Ecuador will not forget its “mistreatment” by China in failed talks to finance a hydroelectric station, Ecuadoran President Rafael Correa said on Saturday, threatening to seek financing from Taiwan.
Correa said that he “unilaterally ended” talks on Wednesday with the Chinese bank Eximbank “because of the mistreatment and the rudeness” that the Ecuadoran negotiator endured.
“We will not forget this,” Correa said in his weekly broadcast.
Correa said there were “many alternatives” to obtaining financing for the hydroelectric project, including from Taiwan.
“We have shown much solidarity toward China, supported the ‘one China’ policy, have supported China, but we will not forget how they treated us,” Correa said.
Correa’s leftist administration considered “unacceptable” China’s conditions for a US$1.7 billion loan to build the Coca Codo Sinclair hydroelectric plant. Eximbank had demanded that Ecuador’s central bank put its assets up as collateral for the loan.

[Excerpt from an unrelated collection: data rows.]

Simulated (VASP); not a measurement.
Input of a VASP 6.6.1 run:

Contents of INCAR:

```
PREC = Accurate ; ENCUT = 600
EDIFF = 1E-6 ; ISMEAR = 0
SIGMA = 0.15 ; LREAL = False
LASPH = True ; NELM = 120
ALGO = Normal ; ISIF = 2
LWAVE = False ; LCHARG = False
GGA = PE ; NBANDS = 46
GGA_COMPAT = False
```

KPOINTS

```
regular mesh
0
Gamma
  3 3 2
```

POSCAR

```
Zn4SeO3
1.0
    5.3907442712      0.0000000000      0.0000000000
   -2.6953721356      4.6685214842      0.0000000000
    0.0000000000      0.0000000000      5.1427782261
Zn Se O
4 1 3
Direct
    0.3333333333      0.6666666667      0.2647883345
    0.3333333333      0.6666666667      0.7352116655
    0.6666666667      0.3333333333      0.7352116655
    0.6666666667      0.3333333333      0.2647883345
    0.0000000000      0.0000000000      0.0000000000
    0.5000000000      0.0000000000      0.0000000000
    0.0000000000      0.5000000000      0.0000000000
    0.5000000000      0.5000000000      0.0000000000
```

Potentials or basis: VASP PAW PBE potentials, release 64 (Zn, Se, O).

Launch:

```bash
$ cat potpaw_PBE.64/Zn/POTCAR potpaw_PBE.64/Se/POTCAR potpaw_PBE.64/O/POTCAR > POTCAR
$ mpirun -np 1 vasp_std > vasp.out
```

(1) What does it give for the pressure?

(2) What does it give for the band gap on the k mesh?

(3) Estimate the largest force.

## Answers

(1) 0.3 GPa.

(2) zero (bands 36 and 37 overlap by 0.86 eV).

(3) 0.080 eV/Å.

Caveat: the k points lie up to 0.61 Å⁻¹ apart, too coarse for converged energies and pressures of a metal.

“Never before,” said Correa, had anyone made such requests, which in any case were forbidden by law.
If the Chinese “are going to treat us like another transnational corporation, with more rigor than the International Monetary Fund ... we will seek financing elsewhere. We are not going to surrender our sovereignty, even to a country as beloved as China,” he said.
The comments came after Ecuador and China signed US$4.7 billion in cooperation agreements in November during a visit by Jia Qinglin (賈慶林), chairman of the National Committee of the Chinese People’s Political Consultative Conference.
Asked for comment, Ministry of Foreign Affairs deputy spokesman James Chang (章計平) said Taiwan would evaluate Ecuador’s needs for development after Taiwan’s representative office in Ecuador had received the relevant information and reported back to Taipei.
“We consider it important to develop substantial relations with countries that do not have diplomatic ties with Taiwan,” Chang said.